Technically Speaking
Putting aside such philosophical matters, there's also a technical matter to be discussed here. Under the usual measure-theoretic formulation of probability theory, we have a sample space $\Omega$ and a family $\mathcal{F} \subseteq \mathcal{P}(\Omega)$ of events (measurable subsets of $\Omega$), and the probability of an event $A \in \mathcal{F}$ is its measure $\mathbb{P}(A)$. There is nothing in the axioms of measure theory which say that a non-empty set must have a non-zero measure; and if we interpret $\mathcal{F}$ as the set of all possible events, it's clear that an impossible event is not the same thing as an event of zero probability.
Example
To give a concrete example, consider a random variable $X$ which is uniformly distributed on the interval $[0, 1]$. Although $\mathbb{P}[X \in (a, b)] = b - a$ for all $(a, b) \subset [0, 1]$, the axioms of probability force us to conclude that $\mathbb{P}[X = x] = 0$ for any individual $x \in [0, 1]$: for if $\mathbb{P}[X = x] = \varepsilon > 0$, because $X$ is uniformly distributed, by additivity of the probabilities of disjoint events, we'd be forced to conclude that $[0, 1]$ contains at most $\frac{1}{\varepsilon}$ (a finite number!) points, which is absurd.
A: Probability theory is an abstract subject, which is not limited to the real world. In cases where it is limited to the real world, an event of zero probability will not occur. But the abstract underpinning of the real-world cases allows for the occurrence of zero-probability events; when you translate these abstract events into events that are physically detectable, their probabilities become non-zero.
A: Zero probability isn't impossibility. If you were to choose a random number from the real line, 1 has zero probability of being chosen, but still it's possible to choose 1.
A: Adding to what others have already mentioned. There is also this notion of plausible event. I am not sure if this is standard. But in the book "Measure Theory and Probability" by Malcolm Ritchie Adams and V. Guillemin, a plausible event is defined as an event which corresponds to a Borel set.
Hence, my understanding of the three words is as follows:
If we take the probability space $(X,\mathscr{F},\mu )$,
An event $A \subseteq X$ is impossible if $A = \emptyset$
An event $A \subseteq X$ is implausible if $A \notin \mathscr{F}$
An event $A \subseteq X$ is improbable if $\mu^*(A) = 0$
A: Mathematicians generally formalize probability using the notion of a probability space and measure theory. In this formalism it is possible for an event to have probability $0$ without being the empty event. Perhaps the simplest "realistic" (and I use the word loosely) example of such an event is the event of flipping only heads infinitely many times. This event has probability $0$, but it is not empty, which is what one might call a formal definition of "impossible."

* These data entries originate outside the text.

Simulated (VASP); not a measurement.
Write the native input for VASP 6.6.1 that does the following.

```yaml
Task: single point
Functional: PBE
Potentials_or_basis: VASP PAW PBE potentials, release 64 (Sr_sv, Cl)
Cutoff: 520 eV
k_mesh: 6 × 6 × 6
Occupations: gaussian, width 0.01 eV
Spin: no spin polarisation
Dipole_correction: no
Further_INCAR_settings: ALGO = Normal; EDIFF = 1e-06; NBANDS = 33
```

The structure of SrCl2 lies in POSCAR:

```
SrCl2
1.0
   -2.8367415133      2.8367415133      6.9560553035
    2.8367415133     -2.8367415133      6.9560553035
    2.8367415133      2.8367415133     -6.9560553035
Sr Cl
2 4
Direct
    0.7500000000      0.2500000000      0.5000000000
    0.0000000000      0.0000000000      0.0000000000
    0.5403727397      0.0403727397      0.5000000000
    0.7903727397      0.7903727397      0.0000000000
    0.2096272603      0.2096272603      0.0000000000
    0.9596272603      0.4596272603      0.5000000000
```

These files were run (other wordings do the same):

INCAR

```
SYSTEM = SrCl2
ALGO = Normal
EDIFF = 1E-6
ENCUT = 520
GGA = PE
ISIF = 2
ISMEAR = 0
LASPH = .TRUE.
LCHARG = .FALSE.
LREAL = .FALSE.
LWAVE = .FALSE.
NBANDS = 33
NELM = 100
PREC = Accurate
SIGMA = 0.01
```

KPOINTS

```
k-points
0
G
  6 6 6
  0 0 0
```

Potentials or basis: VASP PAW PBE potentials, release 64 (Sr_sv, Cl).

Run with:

The underlying probability space is the set of possible ways to flip a coin infinitely many times. An example of an impossible event here is that you flip, say, cat. The coin has only a heads side and a tails side; it doesn't have a cat side, so flipping cat is impossible. 
(Whether this formalism says anything reasonable about the real world is debatable. In practice, events of sufficiently small probability are already impossible. The above is just a statement about a certain mathematical formalism that has proven to be useful in certain contexts. In mathematics, we want to prove statements about some class of objects. Sometimes we can prove that the statement holds with probability $1$, but this does not imply that it holds for all objects, and since we actually care about all objects this distinction really does need to be made in mathematics.) 
A: Let $A$ be an event, $\Pr$ be the probability measure.
$A$ has zero probability if $\Pr(A) = 0$.
$A$ is impossible if $A=\emptyset$.
Impossibility implies zero probability, but the reverse is false. Consider the real line $\mathbb{R}$; if you randomly select a number $x$, the probability that $x=0$ is $0$, but this is not impossible. In fact, the probability that $x$ belongs to some countable set, e.g $\mathbb{Q}$, is also $0$.
From a purely mathematical point of view, impossibility is simply a stronger statement, so impossibility cannot be described by probability measure. However, another way of thinking might shed some light. That is, if the probability that something exists has probability greater than $0$, then it exists. This notion has been used for some mathematical arguments.
A: I believe the root of this confusion is all because Math(in its nature) is in general(including probabilities) always more serious towards its concepts, than we -the humans- are. And this seriousness is exactly what brings Math its clarificationability(the power of turning vague into non-vague) and simplificationability(the power of turning complicated into simple), two of its core ultimate goals!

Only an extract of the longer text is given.